Line 26.   List each of the organization's officers, directors, trustees, and other persons having responsibilities or powers similar to those of officers, directors, or trustees. List all of these persons even if they did not receive any compensation from the organization. Show all forms of compensation received by each listed officer, etc. Enter “-0-” in columns (c), (d), and (e) if none was paid.

Note.   If you pay any other person, such as a management service company, for the services provided by any of your officers, directors, trustees, or key employees, report the compensation and other items on line 26 as if you had paid the officer, etc. directly.

Column (b).   In column (b), a numerical estimate of average hours per week devoted to the position is required for a complete answer. Phrases such as “as needed” or “as required” are unacceptable.

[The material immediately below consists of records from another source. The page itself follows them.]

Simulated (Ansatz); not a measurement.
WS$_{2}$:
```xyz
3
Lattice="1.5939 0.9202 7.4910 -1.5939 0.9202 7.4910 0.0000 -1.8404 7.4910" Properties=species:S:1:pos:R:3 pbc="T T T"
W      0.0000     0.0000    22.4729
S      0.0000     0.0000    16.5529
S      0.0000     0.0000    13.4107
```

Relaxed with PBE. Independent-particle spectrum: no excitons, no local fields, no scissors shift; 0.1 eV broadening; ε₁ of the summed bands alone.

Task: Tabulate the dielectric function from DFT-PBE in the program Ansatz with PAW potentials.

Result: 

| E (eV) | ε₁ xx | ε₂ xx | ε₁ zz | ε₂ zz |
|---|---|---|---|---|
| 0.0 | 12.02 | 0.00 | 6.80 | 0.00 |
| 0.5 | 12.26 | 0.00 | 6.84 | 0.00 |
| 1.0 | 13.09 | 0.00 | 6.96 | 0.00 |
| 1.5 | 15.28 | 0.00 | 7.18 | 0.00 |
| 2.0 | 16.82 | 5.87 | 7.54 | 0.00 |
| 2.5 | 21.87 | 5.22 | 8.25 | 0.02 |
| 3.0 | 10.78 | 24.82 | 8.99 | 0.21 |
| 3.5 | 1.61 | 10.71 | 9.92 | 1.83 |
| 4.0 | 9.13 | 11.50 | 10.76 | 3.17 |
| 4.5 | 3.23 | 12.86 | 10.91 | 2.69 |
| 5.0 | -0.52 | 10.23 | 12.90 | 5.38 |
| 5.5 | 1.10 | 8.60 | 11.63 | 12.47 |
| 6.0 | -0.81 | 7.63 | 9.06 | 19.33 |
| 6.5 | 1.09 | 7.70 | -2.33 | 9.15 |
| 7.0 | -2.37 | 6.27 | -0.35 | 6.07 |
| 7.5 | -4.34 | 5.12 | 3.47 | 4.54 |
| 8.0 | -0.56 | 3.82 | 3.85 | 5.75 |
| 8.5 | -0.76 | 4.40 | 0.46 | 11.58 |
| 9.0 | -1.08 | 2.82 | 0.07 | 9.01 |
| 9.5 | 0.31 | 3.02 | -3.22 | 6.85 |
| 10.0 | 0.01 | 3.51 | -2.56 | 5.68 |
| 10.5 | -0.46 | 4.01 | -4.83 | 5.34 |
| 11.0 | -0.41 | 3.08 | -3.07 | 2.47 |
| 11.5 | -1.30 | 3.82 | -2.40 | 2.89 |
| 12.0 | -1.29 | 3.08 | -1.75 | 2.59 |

Column (c).   Include all forms of deferred compensation (whether or not funded and whether or not the deferred compensation plan is a qualified plan under section 401(a)) and payments to welfare benefit plans on behalf of the officers, etc.

Column (d).   Enter expense allowances or reimbursements that the recipients must report as income on their separate income tax returns. Examples include amounts for which the recipient did not account to the organization or allowances that were more than the payee spent on serving the organization. Include payments made under indemnification arrangements, the value of the personal use of housing, automobiles, or other assets owned or leased by the organization (or provided for the organization's use without charge), as well as any other taxable and nontaxable fringe benefits. Get Pub. 525, Taxable and Nontaxable Income, for details.

Column (e).   Enter salary, fees, bonuses, and severance payments received by each person listed.

  Black lung benefit trusts that pay salaries, wages, or other compensation to officers or other employees are generally liable for filing Form 941, Employer's Quarterly Federal Tax Return, and Form 940, Employer's Annual Federal Unemployment (FUTA) Tax Return, to report social security, withholding, and federal unemployment taxes.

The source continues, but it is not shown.